Ski Industry Wages an Uphill Battle for Brighter Horizons
DENVER — Adam Aron figures he doesn’t need a human-sized mouse with big ears to lure vacationers to his playground.
What he does need, though, is a way to convince harried Americans that there is more respite on his mountaintops of waist-deep snow and towering pines than at a theme park.
“What we’re competing against is a beach in Hawaii or a ship in the Caribbean or some other use of the discretionary dollar,” said Aron, who heads Vail Resorts Inc. “As a result of that, we have to offer at our resorts the kinds of alternatives and options that consumers are getting in other places.”
A former cruise line executive, Aron has set Vail Resorts on a course to meet that challenge by acquiring four resorts and raising $266 million in an initial stock offering.

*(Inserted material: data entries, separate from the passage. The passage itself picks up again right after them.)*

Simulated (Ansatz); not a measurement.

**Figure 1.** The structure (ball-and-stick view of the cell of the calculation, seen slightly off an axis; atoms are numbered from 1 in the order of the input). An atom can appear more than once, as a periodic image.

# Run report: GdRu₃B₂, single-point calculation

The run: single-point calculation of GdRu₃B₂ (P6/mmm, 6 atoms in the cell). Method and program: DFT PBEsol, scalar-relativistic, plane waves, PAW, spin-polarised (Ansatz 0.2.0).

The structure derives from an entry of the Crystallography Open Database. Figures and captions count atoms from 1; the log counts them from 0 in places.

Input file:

It was one of four major mergers in the ski industry over the last year, part of an ongoing consolidation designed to bolster growth by making resorts less dependent on weather and more attractive to a new generation of sports enthusiasts.
“Consolidation is just a fact of business life today,” said Michael Berry, president of the National Ski Areas Assn. “The ski industry is no different than any other business in this country today, whether it’s the grocery store or the auto dealership.”
For decades, the 63-year-old ski industry enjoyed healthy growth thanks to the baby boomers, who embraced the sport. All a resort had to do was provide skis, a lift to the top of a mountain and nourishment.
In the late 1970s, artificial snow-making entered the scene, revolutionizing the industry.
“It became obvious that snow-making was fundamental. . . . It also required resorts to make a significant capital investment. That really caused the demise of the mom-and-pop ski area,” Berry said.
As resorts began pouring capital into the technology, skiers began to change. Aging baby boomers, estimated at 78 million, were replaced by Generation Xers, who number about 44 million, Berry said.
“When, in fact, the Generation Xers were in their late teens and early 20s, the industry struggled with that. They didn’t know why [skier numbers diminished],” Berry said. “We were talking to fewer people.”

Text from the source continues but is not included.